To detect moving objects, the program will compare the current and previous frame. If there is a moving object, the color value of that pixel is likely to be changed; if there is no moving object, the color of that pixel is likely to stay the same.

Compare in theory

This figure shows how the comparison works. From (a) to (b), the upper object moves right for one tile, the lower object does not move. By subtracting (a) and (b), (c) highlights an area containing moving objects. In the shader program, the shader will compare front (current frame) and back (previous frame) of fb_raw. This gives several blobs indicating the positions of moving objects in the scene.

However, this algorithm is not detecting objects and then highlighting object that is moving; in fact, it is detecting the side effect of moving object, which is the change in RGB value of pixels. As the figure shows, this algorithm does not detect the upper object, it only detects the change of color on both sides of this object.

Compare small cars

This algorithm works quite well for small sedans, these types of vehicles have distinct colors on different portions. For example, a white car normally has a black bumper, a white engine cover, a black wind shield, and a white roof.

Compare large trucks

Larger vehicles like container trailer and bus have a huge flat surface of a single color; hence, this algorithm will not work as well as it has on smaller vehicles. The above example shows the result of applying this algorithm on a bus, it gives a large number of small, separated blobs.

To fix this problem, a second stage shader program is used. In this program, the shader will group the blobs that are close to each other together to form a single blob that indicates the moving object. A roadmap containing the width of each pixel in the road-domain is used to determine the threshold distance between each blob when performing the grouping. This threshold is about half of the width of most road vehicles in road-domain. For objects closer to the screen, this threshold is larger than that far from the screen in screen-domain, because objects closer to the screen look larger than objects far from screen in perspective view.

Compare and fix

The above graph shows the comparison result after the fix. In this example, small blobs are grouped together to form a single larger blob that covers the moving object in the scene. The threshold makes sure that blobs of different objects will not be grouped together.

3 - Edge detection

Most imaging processing algorithms will find the center of each object to form a single point of reference, and then measure the speed of that center reference point. To do this, the program needs to find the center of mass of each blob provided by the previous stage. This is easy to perform in CPU; however, for tile-based rendering GPU, the shader programs are executed on every pixel. Hence, this method is not favored. Furthermore, this method suffers from overlapping objects. When two objects overlap with each other, the program will find the center of mass of the combination of these two objects.

In contrast, we will not find the center of mass and measure the speed of this center point. We will find the edge of the object, then measuring the speed of each single pixel of the edge. This eliminates the issue of overlapped objects.

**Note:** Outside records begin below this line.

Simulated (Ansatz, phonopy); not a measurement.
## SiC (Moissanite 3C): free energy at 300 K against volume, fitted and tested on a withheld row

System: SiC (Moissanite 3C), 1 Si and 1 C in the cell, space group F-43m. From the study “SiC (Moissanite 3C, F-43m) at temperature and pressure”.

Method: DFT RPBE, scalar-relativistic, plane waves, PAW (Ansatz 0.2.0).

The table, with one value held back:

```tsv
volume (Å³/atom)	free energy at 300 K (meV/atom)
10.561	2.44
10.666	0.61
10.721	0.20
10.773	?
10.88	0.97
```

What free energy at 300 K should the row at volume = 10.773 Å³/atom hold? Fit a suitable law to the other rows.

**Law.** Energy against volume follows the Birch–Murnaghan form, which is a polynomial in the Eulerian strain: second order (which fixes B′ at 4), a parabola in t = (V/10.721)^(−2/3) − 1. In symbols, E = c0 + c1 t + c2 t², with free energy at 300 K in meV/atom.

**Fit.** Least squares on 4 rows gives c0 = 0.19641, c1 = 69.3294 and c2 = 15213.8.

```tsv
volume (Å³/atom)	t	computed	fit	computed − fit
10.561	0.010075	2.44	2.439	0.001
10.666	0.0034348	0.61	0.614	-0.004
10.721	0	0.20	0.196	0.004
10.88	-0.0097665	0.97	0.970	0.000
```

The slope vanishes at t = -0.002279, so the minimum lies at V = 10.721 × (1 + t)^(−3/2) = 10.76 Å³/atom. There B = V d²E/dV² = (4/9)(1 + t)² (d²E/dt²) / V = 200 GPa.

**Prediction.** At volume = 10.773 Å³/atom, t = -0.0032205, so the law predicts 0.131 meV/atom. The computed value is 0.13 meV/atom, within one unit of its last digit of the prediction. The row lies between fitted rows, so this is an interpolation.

Furthermore, we will only use the center portion of lower edge of objects. There are a few reasons for using lower edge:

  • The lower edge is closer to the ground; hence the result is more accurate.

  • The lower edge of vehicles is normally bumper, that are flat and have a straight edge; upper edge of some vehicle may not be a straight line.

There are a few reasons for using the center portion of the edge:

  • To remove small objects (noise or unwanted by-product of the blob fix of pervious stage).

  • To prevent search overshot in next stage.

Edge detection

In the above example, the grey area is the result of previous moving object detection. The red line at the lower edge of each blob was donated by the edge detection. The green line shows the centered portion of the lower edge.

4 - Speed measure

To measure the speed of objects, the program measures the difference of road-domain location between two frames of each centered lower edge.

Speed measure

In most cases, especially when the time interval between frames is small, the position of an object in the current frame is close to its position in the previous frame. Therefore, the program does not need to track each individual object in the scene; instead, for each object in the current frame, the program only needs to search for the object in the previous frame with closet distance. In the example below, there are two objects in the scene, A and B. A and B is the position in current frame, A’ and B’ is the position in the previous frame. It is clear to say that A’ is closer to A than B’ to A, B’ is closer to B than A’ to B.

Close search

However, this creates another issue. For the example scene we used, when the video is captured at 10 FPS with 1280 * 720 pixels resolution, objects normally travel at 2 to 3 pixels pre frame in screen-domain at the center of the scene. In another word, the result comes with 33% error due to resolution.

One way is to increase the resolution of the camera. Upgrading the camera from 720p to 1080p could reduce the error by 1 - 720 / 1080 = 33%, however, this increasing the workload by (1920 * 1080) / (1280 * 720) - 1 = 125% and increase the cost of this system.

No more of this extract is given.